It is said that if we are not careful, our possessions end up possessing us. Our possessions can warp our priorities. They can distort how we see life, and how we relate to the world. Our possessions influence our thinking and the choices we make. As our Gospel text tells us, they can keep us from following Jesus.
The wealthy young man who approaches Jesus wants to have it both ways. He wants to keep his wealth and he still wants to earn eternal life. Wealth is not guaranteed to anyone, anyway. It is, however, guaranteed that we all shall face death. No one, not even the wealthy, who have the most opportunities to create a secure and comfortable life on earth, can cheat or bribe death.
This rich man filled with worry comes to Jesus for assurance. He doesn’t come with questions about the law or for a healing. He doesn’t even ask Jesus to grant him eternal life. Instead he asks, “Good teacher, what must I do to inherit eternal life.” Like a well-bred upper crust ruler, he has manners. He figures he can achieve eternal life by his own efforts.
He is so solicitous that he kneels before Jesus, which we have seen done in the gospels only by a mother or a father in distress, pleading for their child’s life, or people who have exhausted any recourse or help and have only Jesus to turn to. This man kneels, not as a sign of despair but to put himself in Jesus’ good graces.
Jesus begins to quash his tactics by responding, with the Law of Moses, quoting from the Ten Commandments. “you know the commandments: don’t murder, steal, lie, cheat, honor your father and mother.” Strikingly, Jesus omits the first four commandments here. The first four, that deal with our relationship with God. So, this wealthy young man has kept the commandments in terms of how he related to other people. It’s his relationship with God that is the problem.
Jesus looked at him. That knowing look. The word used here is used for the look the servant girl gave Peter, that look of recognition, then the look that Jesus gives Peter at the time of his betrayal. It is a look of knowing who you as you are about to go contrary to your essence. The impact of Jesus’ words created severe pain, distress and upset in this young man. He is shocked beyond belief. Give his wealth away to the poor? Then follow Jesus? He leaves without a word. This wealthy young man appears to be the only person who ever rejects a direct offer of discipleship from Jesus in the gospels.
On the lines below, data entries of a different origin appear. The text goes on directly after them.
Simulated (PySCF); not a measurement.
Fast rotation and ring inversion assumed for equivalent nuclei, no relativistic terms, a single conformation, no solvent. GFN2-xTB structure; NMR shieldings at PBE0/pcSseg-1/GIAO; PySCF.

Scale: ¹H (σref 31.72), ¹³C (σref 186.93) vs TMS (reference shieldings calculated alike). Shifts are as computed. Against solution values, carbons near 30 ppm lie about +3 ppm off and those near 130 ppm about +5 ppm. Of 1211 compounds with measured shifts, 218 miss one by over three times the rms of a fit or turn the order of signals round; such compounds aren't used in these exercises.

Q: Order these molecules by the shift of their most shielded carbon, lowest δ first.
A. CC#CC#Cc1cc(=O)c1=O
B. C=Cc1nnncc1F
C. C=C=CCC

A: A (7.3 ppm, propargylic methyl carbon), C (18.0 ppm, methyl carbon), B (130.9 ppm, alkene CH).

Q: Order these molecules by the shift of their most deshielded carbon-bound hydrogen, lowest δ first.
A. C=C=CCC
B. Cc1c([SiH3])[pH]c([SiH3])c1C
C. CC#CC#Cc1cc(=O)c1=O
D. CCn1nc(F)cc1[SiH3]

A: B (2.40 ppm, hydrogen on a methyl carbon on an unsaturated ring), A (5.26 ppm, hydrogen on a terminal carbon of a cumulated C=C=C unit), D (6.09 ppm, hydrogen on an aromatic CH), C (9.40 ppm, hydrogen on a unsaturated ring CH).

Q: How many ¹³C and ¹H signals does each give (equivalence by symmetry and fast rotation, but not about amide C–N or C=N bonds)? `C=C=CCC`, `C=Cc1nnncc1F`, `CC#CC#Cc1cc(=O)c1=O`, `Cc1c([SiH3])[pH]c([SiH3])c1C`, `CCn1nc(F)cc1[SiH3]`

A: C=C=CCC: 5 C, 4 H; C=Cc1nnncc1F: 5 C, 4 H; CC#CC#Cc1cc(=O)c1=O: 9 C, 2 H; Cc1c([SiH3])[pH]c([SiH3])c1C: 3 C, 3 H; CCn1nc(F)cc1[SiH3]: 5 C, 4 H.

Despite all this, or, because of all this, the text tells us that Jesus loved this man. Now, Jesus talks a lot about love. Love is to be an important theme in the Scriptures. How God so loved the world. How we are to love our enemies. How we are to love our neighbors as ourselves. We know Jesus loved Martha, her sister and Lazarus, that there was a disciple who Jesus loved. However, of all the people Jesus healed and reached out to and taught, only here it does it mention how specifically that Jesus loved this unnamed rich young man. Jesus loved him. Jesus saw beyond his façade to the heart of his problem. Jesus saw what was missing from his life. Spiritual freedom. His wealth trapped him and kept him from loving fully. Yet Jesus loved him. A rich young man. We can’t get more perfect than that.
Perfection in the Biblical context doesn’t mean a life without failure. It means to be spiritually whole, complete and mature; to realize who you are meant to be. The Accumulations of possessions get in the way of wholeness. That is why Jesus says, “how hard it is for those who have wealth to enter the kingdom of God.” He didn’t say impossible. He said it was hard. Some scholars say there existed a gate into Jerusalem called an “Eye of the Needle” where a camel had to be stripped of all its baggage, get on its knees, and be pushed and pulled through and barely made it in. That’s how hard it is to enter heaven when we cling to our possessions. No way can we get a camel through a literal eye of a needle. Jesus’ point is well taken. Either way we look at it, it’s impossible.
Jesus is not condemning wealth or money in and of itself. I like the Dolly Parton sums it up: “don’t get so busy making a living that you forget to make a life.” It seems like our rich young friend left God out of the equation and Jesus was trying to help him put God back in. However, he had already become too enamored, too addicted to the illusions of wealth, Jesus was never more than a “Good Teacher” in his book. Never the Messiah. Never the Son of God. Never Savior. Never Lord. How is that? That’s the treasure he would have discovered if he laid up treasure in heaven.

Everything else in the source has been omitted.